Stories are dangerous things. They surround us, even if we’re not necessarily aware of them. In their primal allure, they can command all of our attention, to the point where nothing else matters. We find them and make them all the time, often by accident, just by going one place instead of another, or lingering long enough to have a conversation with someone else. They are why we see ourselves as good or noble — they’re the root of our delusions and the strength of our convictions. It’s impossible to tell whether stories serve us, or we serve them. There is peril in this. That’s what makes them stories.
In George Miller’s fantasy film Three Thousand Years of Longing, Alithea Binnie (Tilda Swinton) is a narratologist, an expert in an anthropological field of study that examines stories, and how humanity has molded them and been molded by them. This makes her the perfect protagonist for a story: someone who thinks she’s smarter than the one she’s in.
This particular story begins on a work trip abroad, where Alithea acquires a filthy, ancient bottle from a curio shop. Upon bringing it to her hotel room and cleaning it, she discovers that her new bottle has held a djinn of myth (Idris Elba) for millennia. As in so many past tales about djinns, Alithea is now entitled to three wishes.
However, she knows this kind of story, and she cautions the djinn that there are no “genie offers three wishes” fables that aren’t cautionary tales. But the djinn is bound by the rules of the story, and in an attempt to sway her into making her wishes so he can be free, he tells her several anecdotes from his millennia-long history, trying to illustrate how her assumptions aren’t necessarily true. Maybe, he suggests, if she’s wise, she can make her wishes without fear of regret.
George Miller’s follow-up to Mad Max: Fury Road is nothing like his now-legendary action opus. It’s a quiet, contemplative film that eschews action for a series of conversations between its two leads, visually dramatized in CGI-rich style. The djinn is the storyteller, and the narratologist is there to interrogate his work. Between their exchanges — most drawn fairly directly from the A.S. Byatt story “The Djinn in the Nightingale’s Eye,” adapted by Miller and his daughter, Augusta Gore — the audience is treated to beautifully textured vignettes about bloodthirsty kings, doomed geniuses, and dreamers who long for escape. The craft Miller brought to Fury Road’s relentless chases is now channeled into wondrous stillness, a canvas meant to capture the sheer yearning at the heart of a story. The desire to be known by and know others more fully. One could call that love.
Three Thousand Years of Longing is a languid film that luxuriates in the simple pleasure of listening to a good story well told. As the djinn, Elba delivers his lines in a voice that’s sonorous and dripping with history. The lyrical language is poetic in a manner that survives the passage of time, speaking words meant to be remembered in a bustling scientific age where it’s natural to forget. As Alithea implies, the beauty of his stories invites skepticism, especially in what seems to her like a far less beautiful world.

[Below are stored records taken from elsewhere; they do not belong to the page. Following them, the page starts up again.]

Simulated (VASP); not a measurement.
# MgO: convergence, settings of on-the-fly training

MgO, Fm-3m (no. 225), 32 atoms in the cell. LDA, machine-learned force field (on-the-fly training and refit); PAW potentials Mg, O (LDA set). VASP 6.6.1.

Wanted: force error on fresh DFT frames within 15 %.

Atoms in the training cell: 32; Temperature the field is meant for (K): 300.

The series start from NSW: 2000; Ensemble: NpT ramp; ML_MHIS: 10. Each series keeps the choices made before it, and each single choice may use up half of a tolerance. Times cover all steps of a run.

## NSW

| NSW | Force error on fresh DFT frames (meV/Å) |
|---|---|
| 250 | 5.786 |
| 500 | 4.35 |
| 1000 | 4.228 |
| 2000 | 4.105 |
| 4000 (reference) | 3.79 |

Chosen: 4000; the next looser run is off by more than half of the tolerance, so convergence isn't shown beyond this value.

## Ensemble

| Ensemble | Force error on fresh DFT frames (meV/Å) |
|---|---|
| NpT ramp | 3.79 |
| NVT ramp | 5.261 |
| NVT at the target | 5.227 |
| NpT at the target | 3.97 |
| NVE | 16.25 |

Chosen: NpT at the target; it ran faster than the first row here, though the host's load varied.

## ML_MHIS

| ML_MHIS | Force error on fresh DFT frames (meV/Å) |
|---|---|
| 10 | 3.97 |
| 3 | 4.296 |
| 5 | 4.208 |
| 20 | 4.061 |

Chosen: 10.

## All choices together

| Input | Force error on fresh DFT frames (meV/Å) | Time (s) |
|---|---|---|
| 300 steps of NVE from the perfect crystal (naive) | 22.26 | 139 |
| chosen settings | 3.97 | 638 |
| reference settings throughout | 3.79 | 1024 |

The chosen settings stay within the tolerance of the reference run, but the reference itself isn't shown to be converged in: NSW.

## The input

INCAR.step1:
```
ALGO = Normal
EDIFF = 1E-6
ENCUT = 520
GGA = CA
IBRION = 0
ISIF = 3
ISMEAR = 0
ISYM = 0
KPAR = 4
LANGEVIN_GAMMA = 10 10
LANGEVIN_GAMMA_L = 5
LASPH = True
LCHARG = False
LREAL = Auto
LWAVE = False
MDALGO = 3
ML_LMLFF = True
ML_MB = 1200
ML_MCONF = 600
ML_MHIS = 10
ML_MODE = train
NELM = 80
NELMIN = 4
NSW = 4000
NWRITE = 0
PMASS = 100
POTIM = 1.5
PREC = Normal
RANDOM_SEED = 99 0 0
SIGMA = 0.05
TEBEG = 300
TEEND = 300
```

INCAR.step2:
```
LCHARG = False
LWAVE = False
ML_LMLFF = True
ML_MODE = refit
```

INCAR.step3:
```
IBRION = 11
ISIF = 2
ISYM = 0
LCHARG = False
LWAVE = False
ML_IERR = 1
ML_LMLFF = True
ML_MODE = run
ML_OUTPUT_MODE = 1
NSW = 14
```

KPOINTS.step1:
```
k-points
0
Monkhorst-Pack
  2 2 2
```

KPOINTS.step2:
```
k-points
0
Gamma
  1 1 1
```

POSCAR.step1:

The tension between modernity and fable, storyteller and audience, criticism and escape is a source of sorrow in Three Thousand Years of Longing. In the fringes of its story, the modern world is always there: suffocating, sterile, noisy, skeptical. It is possible, as Alithea continues to doubt the djinn’s increasingly personal stories, that we may no longer be as sensitive to stories’ power, which leaves us that much farther from understanding or loving each other. Maybe we think we’re too good for fables or morality tales. Or perhaps we’re so self-involved that we naturally think every story hinges on whether we personally believe it.
There are films that change the nature of the air you breathe after you watch them, as a motif from its score loops in one’s mind and the color of the world outside the theater doesn’t quite live up to what was seen on screen. Three Thousand Years of Longing is one of those films, a story about stories — a fraught genre prone to self-importance — that isn’t solely interested in their magic as a cloying, unifying force. They are more powerful than that. More dangerous than that. And it turns out that there are few more satisfying ways to explore this than by watching two people who believe they know all there is to know about stories trying to guess how this one ends.
Three Thousand Years of Longing opens in theaters on Aug. 26.